Linux – Understanding Inactive Memory

linuxmemory

When I fire command vmstat -s on my Linux box, I got stats as:

$ vmstat -s
16305800  total memory
16217112  used memory
9117400  active memory
6689116  inactive memory
88688  free memory
151280  buffer memory

I have skipped some details that is shown with this command.

I understand these terms: Active memory is memory that is being used by a particular process. Inactive memory is memory that was allocated to a process that is no longer running.

Just want to know, is there any way I can get the processes, with which inactive memory is allocated? Because top or vmstat command still shows the used memory as sum of active and inactive memory and I can see only processes that are using active memory but what processes are using inactive memory is still a question for me.

Best Answer

There are cases where looking at inactive memory is interesting, a high ratio of active to inactive memory can indicate memory pressure for example, but that condition is usually accompanied by paging/swapping which is easier to understand and observe. Another case is being able to observe a ramping up or saw-tooth for active memory over time – this can give you some forewarning of inefficient software (I've seen this with naïve software implementations exhibiting O(n) type behavior and performance degradation).

The file /proc/kpageflags contains a 64-bit bitmap for every physical memory page, you can get a summary with the program page-types which may come with your kernel.

Your understanding of active and inactive is incorrect however

  • active memory are pages which have been accessed "recently"
  • inactive memory are pages which have not been accessed "recently"

"recently" is not an absolute measure of time, but depends also on activity and memory pressure (you can read some of the technical details in the free book Understanding the Linux Virtual Memory Manager, Chapter 10 is relevant here), or the kernel documentation (pagemap.txt).

Each list is stored as an LRU (more or less). Inactive memory pages are good candidates for writing to the swapfile, either pre-emptively (before free memory pages are required) or when free memory drops below a configured limit and free pages are (expected to be imminently) needed.

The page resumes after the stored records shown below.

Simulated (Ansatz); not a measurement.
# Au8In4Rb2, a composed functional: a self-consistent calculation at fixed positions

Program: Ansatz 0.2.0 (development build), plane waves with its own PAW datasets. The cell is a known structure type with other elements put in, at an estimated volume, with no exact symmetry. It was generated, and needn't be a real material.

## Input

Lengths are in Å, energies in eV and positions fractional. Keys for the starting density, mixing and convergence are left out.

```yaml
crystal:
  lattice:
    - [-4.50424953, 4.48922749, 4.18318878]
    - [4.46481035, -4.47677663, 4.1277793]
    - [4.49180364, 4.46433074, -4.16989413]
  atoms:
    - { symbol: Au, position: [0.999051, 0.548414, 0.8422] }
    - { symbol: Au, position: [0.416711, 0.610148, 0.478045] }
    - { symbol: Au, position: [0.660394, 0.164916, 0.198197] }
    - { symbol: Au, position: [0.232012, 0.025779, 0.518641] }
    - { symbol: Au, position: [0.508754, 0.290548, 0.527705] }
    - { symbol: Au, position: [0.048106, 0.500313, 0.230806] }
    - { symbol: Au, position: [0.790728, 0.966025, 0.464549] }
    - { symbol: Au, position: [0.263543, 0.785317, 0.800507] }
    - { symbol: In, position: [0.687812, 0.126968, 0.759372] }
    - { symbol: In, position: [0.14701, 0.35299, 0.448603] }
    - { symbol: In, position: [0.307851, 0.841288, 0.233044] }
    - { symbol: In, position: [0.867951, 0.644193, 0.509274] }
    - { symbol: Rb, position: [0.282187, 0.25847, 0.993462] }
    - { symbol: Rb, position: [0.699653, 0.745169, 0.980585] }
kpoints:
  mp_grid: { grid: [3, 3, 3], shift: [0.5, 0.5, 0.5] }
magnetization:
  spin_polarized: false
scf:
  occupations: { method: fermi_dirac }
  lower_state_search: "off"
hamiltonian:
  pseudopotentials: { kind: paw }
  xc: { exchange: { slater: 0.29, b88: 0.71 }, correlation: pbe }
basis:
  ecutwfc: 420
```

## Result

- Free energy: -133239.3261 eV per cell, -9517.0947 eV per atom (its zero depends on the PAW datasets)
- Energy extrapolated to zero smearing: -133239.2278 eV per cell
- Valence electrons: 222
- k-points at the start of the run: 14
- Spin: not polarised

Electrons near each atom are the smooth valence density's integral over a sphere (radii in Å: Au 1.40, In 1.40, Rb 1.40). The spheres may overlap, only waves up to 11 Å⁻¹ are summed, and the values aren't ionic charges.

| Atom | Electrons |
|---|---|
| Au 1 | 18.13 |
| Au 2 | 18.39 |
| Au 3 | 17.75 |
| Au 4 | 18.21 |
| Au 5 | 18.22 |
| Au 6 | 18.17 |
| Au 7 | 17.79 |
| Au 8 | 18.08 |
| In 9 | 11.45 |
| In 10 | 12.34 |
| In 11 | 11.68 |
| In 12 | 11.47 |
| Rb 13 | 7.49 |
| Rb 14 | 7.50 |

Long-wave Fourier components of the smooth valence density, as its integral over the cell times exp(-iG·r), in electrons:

Either flag applies to pages allocated to running processes, with the exception of persistent or shared memory all memory is freed when a process exits, it would be considered a bug otherwise.

This low level page flagging doesn't need to know the PID (and a memory page can have more than one PID with it mapped in any case), so the information required to provide the data you request isn't in one place.

To do this on a per-process basis you need to extract the virtual address ranges from /prod/PID/maps, convert to PFN (physical page) with /proc/PID/pagemap, and index into /proc/kpageflags. It's all described in pagemap.txt, and takes about 60-80 lines of C. Unless you are troubleshooting the VM system, the numbers aren't very interesting. One thing you could do is count the inactive and swap-backed pages per-process, these numbers should indicate processes which have a low RSS (resident) size compared with VSZ (total VM size). Another thing might be to infer a memory leak, but there are better tools for that task.